‘Climate inaction’ costing lives … A BBC-world news item drew my attention to a new Oxfam report Climate Wrongs and Human Rights, in which a clear connection is made between climate change and human rights (such as: the right to life and security, the right to food, the right to subsistence, the right to health, all internationally recognized human rights that are threatened by the consequences of global warming and climate change). This is a very important connection. Indeed, we usually think about climate change in terms of sciences or in terms of economy (targetting mainly the energy resources and the offsetting) … and the latter can give rise to a very cynical cost calculation and balance. A Jesuit of SJS (the Jesuit Social Justice Secretariat in Rome) once told me: “if the connection is not made between climate change and social justice, we won’t be able to motivate people”. Well, this document should do the trick! There is no way to hide anymore: not acting responsibly in the context of climate change, not changing one’s lifestyles that are directly involved in causing climate change (however small this contribution may be) means infringing upon the human rights of mainly poor people … in Christian terminology: it’s sin. And I would add passionately: those who didn’t know, should know now: they move from ignorance to sin. The focus on human rights allows for a powerful moral perspective and an emphasis on responsibility.

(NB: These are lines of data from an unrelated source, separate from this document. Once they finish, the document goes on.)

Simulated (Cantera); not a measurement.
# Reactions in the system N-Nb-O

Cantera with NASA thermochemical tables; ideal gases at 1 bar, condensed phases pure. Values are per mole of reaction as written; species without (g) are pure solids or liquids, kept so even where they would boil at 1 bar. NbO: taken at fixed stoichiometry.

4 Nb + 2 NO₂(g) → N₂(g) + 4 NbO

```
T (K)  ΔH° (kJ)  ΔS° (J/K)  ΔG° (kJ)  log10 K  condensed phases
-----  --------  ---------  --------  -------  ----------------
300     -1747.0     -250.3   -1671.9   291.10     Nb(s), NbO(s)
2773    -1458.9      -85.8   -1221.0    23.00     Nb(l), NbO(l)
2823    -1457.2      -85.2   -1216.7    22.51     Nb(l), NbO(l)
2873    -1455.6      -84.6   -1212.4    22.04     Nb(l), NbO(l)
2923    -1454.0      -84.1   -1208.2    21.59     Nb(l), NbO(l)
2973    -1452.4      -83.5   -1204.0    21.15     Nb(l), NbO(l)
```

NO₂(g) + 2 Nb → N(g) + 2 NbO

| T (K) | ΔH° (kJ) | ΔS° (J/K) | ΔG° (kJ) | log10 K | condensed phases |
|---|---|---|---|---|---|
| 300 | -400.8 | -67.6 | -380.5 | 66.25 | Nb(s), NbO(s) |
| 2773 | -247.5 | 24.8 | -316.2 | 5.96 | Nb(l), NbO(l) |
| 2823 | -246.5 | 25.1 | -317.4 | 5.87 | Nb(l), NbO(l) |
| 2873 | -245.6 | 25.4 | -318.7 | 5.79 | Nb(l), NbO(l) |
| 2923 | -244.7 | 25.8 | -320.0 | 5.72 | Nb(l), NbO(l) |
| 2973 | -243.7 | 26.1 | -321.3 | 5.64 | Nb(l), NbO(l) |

Oxfam is not naive. It opens a competition for suggestions on how to bring these offenses on human rights to court, ánd it suggests policies of mitigation and adaptation along a set of human rights principles: guarantee a core minimum – a basic standard of rights for all; focus on vulnerability and those whose rights are most at risk; ensure participation of people whose rights are affected by policies; provide accountability and remedies for violations; deliver on international co-operation to realise rights worldwide. It is very concrete and makes us realize how much depends on us and our political will and commitments.
If I would be allowed one comment, at least with regard to the Executive Summary, which is what I have read, I would broaden the emphasis on states, not in the direction of companies because that is done, but in the direction of more international and global institutions. I am wondering whether the concept of states – even in the distinction between rich and poor countries, as the geographical wealth distribution is more complex than that – is still the most workable political and visionary (strategic) perspective, and to focus on the responsibility of states seems to me to be important, but by far not enough for the global, worldwide crisis of global warming and climate change.
The fellow Jesuit at SJS is right … this Oxfam document will help. The Society of Jesus, as one of the worldwide Roman Catholic organisations working at various levels (presence in the fields of suffering, capacity for reflection and transdisciplinary analysis up to the highest academic standards, active in networks that can powerfully affect public opinion and political decision-making, with entries in the mass media and on the internet, tapping into spiritual resources and offering those to people, …), is a wonderful platform to work on the worldwide perspective. So is the Roman Catholic Church as a whole … One may expect that the awareness of a severe sin of omission when not acting, will spur us into ever more real, concrete and universal, service.